I was studying foundations of arithmetic, and reasoning about the set of natural numbers. In Peano arithmetic, we can talk about $\mathbb{N}$ without defining it explicitly or trying to prove its existence (or simply not talk about $\mathbb{N}$ at all), since that is not the purpose of the system.
But I was thinking about a way to define $\mathbb{N}$. Some sources try to do that by postulating some axiom asserting the existence of an inductive set, and extracting the naturals from it in a weird way (perhaps weird because the notation seemed strange to me).
My reasoning, however, is as follows:
We first define a set $I$ as the set of all sets $S$ that satisfy the conditions $0\in S$ and $\forall n[(n\in S)\rightarrow(n^{+}\in S)]$:
$$[S\in I]\Leftrightarrow[(0\in S)\land\forall n[(n\in S)\rightarrow (n^{+}\in S)]]$$
Finally, we define $\mathbb{N}$ as the intersection of all the sets in $I$:
$$\mathbb{N}:=\bigcap_{S\in I}(S)$$
My question is whether this definition is correct or not, and whether it is circular somehow, specially in the condition with quantification over $n$:
Are we already assuming the universe of discourse as $\mathbb{N}$ in the quantified condition?
Some insights I had so far:
It appears that the condition could be replaced with $\forall n\in S(n^+\in S)$, but I'm not sure if this is different though.
Correct me if I'm wrong: in standard set-theory, we assume the universe of discourse to be all sets, so I think that the universe is not necessarily a set, otherwise we could reach a paradox. So maybe the universe of discourse of the quantified condition is not necessarily $\mathbb N$. I wonder if we can talk about the natural numbers collectively without referring to the set that we are trying to define, or if we need a larger superset containing them, but not only them, for the definition to hold.
Yes, $\forall n \in S(n^+ \in S)$ and $\forall n ((n \in S) \rightarrow (n^+ \in S))$ are equivalent (and usually the first is just short way to write the second).
Property you use ($0 \in S \wedge \forall n \in S(n^+ \in S)$) is called "inductive" (we say "$S$ is inductive set"). But your $I$ is ill-defined: there is no set of all inductive sets (there are too many inductive sets).

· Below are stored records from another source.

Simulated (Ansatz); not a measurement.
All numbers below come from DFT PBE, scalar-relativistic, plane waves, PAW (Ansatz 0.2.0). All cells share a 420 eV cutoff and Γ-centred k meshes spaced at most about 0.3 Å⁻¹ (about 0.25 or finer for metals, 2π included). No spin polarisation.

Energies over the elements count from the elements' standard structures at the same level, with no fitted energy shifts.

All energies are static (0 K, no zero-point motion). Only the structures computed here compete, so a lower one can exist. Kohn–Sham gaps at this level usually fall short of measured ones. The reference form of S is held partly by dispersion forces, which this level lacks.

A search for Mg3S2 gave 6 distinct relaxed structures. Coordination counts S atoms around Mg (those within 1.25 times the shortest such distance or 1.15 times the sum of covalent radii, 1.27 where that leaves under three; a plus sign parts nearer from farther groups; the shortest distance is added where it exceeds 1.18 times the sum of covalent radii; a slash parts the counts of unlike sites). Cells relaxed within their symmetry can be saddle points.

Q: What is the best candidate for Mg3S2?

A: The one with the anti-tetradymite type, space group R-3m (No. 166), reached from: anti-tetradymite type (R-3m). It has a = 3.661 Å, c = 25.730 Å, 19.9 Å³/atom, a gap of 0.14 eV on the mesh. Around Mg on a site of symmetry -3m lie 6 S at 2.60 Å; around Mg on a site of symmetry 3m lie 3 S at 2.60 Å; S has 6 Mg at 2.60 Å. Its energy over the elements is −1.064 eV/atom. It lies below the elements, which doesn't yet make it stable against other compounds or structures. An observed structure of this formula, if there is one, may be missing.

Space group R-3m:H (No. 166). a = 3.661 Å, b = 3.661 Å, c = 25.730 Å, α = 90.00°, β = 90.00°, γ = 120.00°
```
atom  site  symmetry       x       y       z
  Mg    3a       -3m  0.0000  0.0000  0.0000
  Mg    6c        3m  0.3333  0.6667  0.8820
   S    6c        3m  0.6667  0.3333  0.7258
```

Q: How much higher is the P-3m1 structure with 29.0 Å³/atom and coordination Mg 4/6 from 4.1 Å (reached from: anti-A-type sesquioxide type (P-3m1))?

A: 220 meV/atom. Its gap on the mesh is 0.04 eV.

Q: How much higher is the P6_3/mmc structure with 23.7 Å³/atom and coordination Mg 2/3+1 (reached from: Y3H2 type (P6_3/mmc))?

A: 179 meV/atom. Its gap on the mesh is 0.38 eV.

However, in set theory there is axiom of infinity, that says there is at least one inductive set. Let $A$ be some inductive set, and let $I_A$ be family of all inductive subsets of $A$ (including $A$ itself). Then we can define $\mathbb N$ as $\bigcap\limits_{S \in I_A} S$. We need to prove that this intersection doesn't depend on choice of $A$, but it's easy.
"Universe" in such context is usually considered to be all sets, and we need to find $\mathbb N$ among all sets. Peano arithmetic doesn't speak about $\mathbb N$ directly, but when we speak about models of arithmetic, we need $\mathbb N$ as a set we can define functions and subsets on.